An illustration picture shows euro and US dollar banknotes and coins
India’s foreign exchange reserves at over $400 billion look great. But the portfolio flow-driven accumulation comes with a set of uncertainties and challenges.
So, economists and currency dealers are not betting on great usage of this wealth. What the reserves offer for now is improved import coverage of about 13 months, almost double the 2013 level of less than seven months. And, ammunition to arrest a rapid rupee slide if one is triggered, either by actions of the US Federal Reserve or geopolitical uncertainty.
However, even that would be limited and the Reserve Bank of India (RBI) will eventually have to let the rupee find its own level, experts say.
“Generally, reserves by itself do not mean much for the currency. It gives the comfort that the central bank has enough ammunition to intervene when flows reverse but will the RBI intervene in full force then is the question,” says Jayesh Mehta, head of treasury at Bank of America-Merrill Lynch.
It is important to remember that the reserves have been accumulated due to the central bank’s constant intervention in the market. So much so over the past year that currency dealers say the biggest buyer of the dollar in the market is the RBI, overshadowing the traditional big buyers, the oil marketing companies.
Year-to-date the central bank added a net $40 billion of reserves in its kitty. In the same period, between January till now, total portfolio flow, in both debt and equities, was Rs 1,74,224 crore or roughly $27.2 billion. Had the RBI not intervened in the market to buy dollars, the rupee would have reached 50-55 a dollar, wiping out India’s export competitiveness.
According to Hitendra Dave, HSBC’s head of global markets for India, dollar flows are unlikely to see a meaningful slowing in the near term and, therefore, the chance of rupee depreciation is less.
Besides, say currency dealers, if the central bank tries to actively depreciate the rupee, foreign investors would pour in more money, betting that they would be repatriating their investment at a time when the rupee would be stronger than their entry point. That would be a never-ending cycle for the central bank, at a time when global liquidity is awash and places to invest the money are fewer.
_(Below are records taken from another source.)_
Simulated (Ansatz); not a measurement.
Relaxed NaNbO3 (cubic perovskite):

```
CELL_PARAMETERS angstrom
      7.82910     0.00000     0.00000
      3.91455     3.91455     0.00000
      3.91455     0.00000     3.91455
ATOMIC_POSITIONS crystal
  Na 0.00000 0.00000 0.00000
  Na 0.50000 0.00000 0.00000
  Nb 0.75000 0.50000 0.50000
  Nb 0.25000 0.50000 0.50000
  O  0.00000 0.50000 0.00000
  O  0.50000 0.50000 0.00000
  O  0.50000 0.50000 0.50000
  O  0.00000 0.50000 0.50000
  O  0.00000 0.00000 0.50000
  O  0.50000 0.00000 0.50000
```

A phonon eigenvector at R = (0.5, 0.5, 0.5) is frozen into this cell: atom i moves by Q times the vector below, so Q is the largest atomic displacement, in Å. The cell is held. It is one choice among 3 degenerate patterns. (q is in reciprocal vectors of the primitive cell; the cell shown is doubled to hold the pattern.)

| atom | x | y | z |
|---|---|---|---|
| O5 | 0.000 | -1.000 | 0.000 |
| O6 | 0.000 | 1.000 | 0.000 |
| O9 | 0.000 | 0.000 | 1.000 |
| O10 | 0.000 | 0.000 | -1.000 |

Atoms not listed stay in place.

Hence, it is unlikely that the reserves could be used to soften the exchange rate. At a time when India is attracting good investor interest, the reserves would continue to rise and the rupee to strengthen.
A strong rupee helps bring down imported inflation, as well as reducing the external debt. At at a time when the central bank is pursuing an inflation targeting framework, a relatively strong rupee is in the interest of the central bank.
Generally, every country tries to accumulate enough of forex reserves to maintain a certain number of months’ import cover. However, that is also coming under more scrutiny. The International Monetary Fund (IMF) maintains that the appropriate level of reserves cannot be determined without reference to the capital account. There is a weak relation between reserves over imports and the occurrence or depth of crises, says IMF. Still, it is generally considered useful to measure reserves against some monetary aggregate and/or some measure of external debt.
But, there are debates on whether three months of import cover is a good indicator or, say, eight months. “There has been no study on the adequacy of forex reserves and import cover. We must also remember that it took about a decade for the RBI to increase its reserves by $100 billion,” says Soumya Kanti Ghosh, group chief economist at State Bank of India.
He says he doesn’t see much reason to be jubilant about the accumulation of forex. “No country in the world has managed to ward off a currency crisis based on the strength of their forex reserves,” he added.
Rather, contrarily, accumulation of reserves has come to the RBI at a steep cost. The central bank revealed in its report for 2016-17 that it earned a return of 0.8 per cent on its foreign currency assets, down from 1.29 per cent in 2015-16. Apart from that, the RBI is incurring a huge cost to sterilise the liquidity brought on by intervention.
When the RBI buys dollars, it creates an equivalent amount of rupee liquidity in the market, which again has to be sterilised by issuing special bonds offering six per cent interest to investors. The foreign funds are coming from countries that have near-zero per cent interest. Hence, the cost to the RBI is steep for building reserves through market intervention. It actually doesn’t make much of economic sense.
“How much of dollars can you buy? The whole world is running a carry trade; whoever buys the dollar is doing a reverse of the carry trade. It has a big cost,” said Hitendra Dave.
Says Saugata Bhattacharya, chief economist of Axis Bank: “Sterilising the intervention-led liquidity is a very costly enterprise. It eventually pushes up interest rates in the economy and at the same time, since RBI invests in low-return foreign currency assets, the cost turns out to be much more than the return.”